Space Station Babylon 5.
Image: Warner Bros.

It’s not clear if the Babylon 5 reboot will ever see the light of day, when you consider how the Writers Guild of America is now on strike and how corporate shuffles had already put its fate in jeopardy. But nine months ago, the creator of the award-winning space drama teased a second secret Babylon 5 project — one that would feature every surviving member of the main cast.

Today, the secret has been revealed: it’s a full-length animated movie from Warner Bros. Animation.

Fuller details will arrive in one week: we don’t even have the title yet. But on his Patreon page, series creator J. Michael Straczynski (JMS) says it’s not a sidebar story, a sequel, or a redo.

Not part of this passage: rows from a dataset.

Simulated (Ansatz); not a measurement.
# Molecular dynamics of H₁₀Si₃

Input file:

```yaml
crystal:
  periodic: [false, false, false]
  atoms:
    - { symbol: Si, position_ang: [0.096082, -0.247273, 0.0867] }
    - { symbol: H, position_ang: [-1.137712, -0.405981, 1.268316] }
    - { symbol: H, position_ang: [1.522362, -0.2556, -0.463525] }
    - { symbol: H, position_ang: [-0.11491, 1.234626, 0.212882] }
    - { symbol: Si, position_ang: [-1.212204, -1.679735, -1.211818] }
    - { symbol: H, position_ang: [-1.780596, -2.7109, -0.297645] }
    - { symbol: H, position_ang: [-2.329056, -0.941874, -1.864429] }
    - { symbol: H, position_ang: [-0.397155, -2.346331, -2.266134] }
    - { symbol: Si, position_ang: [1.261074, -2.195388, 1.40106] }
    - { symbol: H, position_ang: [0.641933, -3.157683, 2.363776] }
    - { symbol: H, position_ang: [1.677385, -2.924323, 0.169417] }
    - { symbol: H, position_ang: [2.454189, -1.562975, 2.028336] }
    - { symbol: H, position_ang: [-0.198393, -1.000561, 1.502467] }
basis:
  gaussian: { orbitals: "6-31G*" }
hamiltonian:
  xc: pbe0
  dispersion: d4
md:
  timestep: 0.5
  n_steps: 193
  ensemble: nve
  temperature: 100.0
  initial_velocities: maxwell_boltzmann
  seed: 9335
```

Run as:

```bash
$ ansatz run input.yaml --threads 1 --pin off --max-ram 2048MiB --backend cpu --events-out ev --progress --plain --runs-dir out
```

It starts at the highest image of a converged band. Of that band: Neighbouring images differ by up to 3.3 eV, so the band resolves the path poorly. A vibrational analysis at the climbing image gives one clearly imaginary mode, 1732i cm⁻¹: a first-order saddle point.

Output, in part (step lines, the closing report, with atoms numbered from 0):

We’ve known for over two weeks that today would be the day, thanks to JMS’s tweets and that Patreon page. We’d already seen a new logo and a mysterious acronym, B5:TRH. He also told the world last August that the entire project has long been finished — which means the writer’s strike shouldn’t affect it one bit — and that it won’t debut until San Diego Comic-Con 2023, which begins July 20th.

Here are some of the best hype tweets he’s whipped up in the intervening months:

I consider Babylon 5 a foundational part of my nerd education, one that surpassed Star Wars and Star Trek because it felt more real, with evolving characters and deep political intrigue that still feels relevant today.

And while it hasn’t traditionally been celebrated with the same fan fervor, it’s an incredibly influential piece of TVit arguably single-handedly pioneered TV shows that told their stories across an entire planned series rather than resetting the agenda every episode. Lost and the Battlestar Galactica reboot get some credit for that, but both Damon Lindelof and Ronald D. Moore borrowed the idea. And don’t get me started on whether Star Trek: Deep Space Nine is a ripoff because Paramount executives allegedly stole the whole space station series playbook that JMS pitched.

I’m very interested to see how JMS weaves a compelling story with the remaining Babylon 5 cast. While he famously built “trapdoors” into every season of the original show in case his actors dropped out, a surprising number of the cast died following the end of the series, including Andreas Katsulas (G’Kar), Mira Furlan (Delenn), Jerry Doyle (Garibaldi), Richard Biggs (Dr. Franklin), Michael O’ Hare (Sinclair), and Stephen Furst (Vir). We wrote a small tribute to Furst when he died in 2017.

The original Babylon 5 got a mild remaster in early 2021 that’s arguably way better than the DVDs; it’s free to stream with ads at The Roku Channel and Tubi, and you can purchase digital episodes via Amazon and iTunes. It left HBO Max this January.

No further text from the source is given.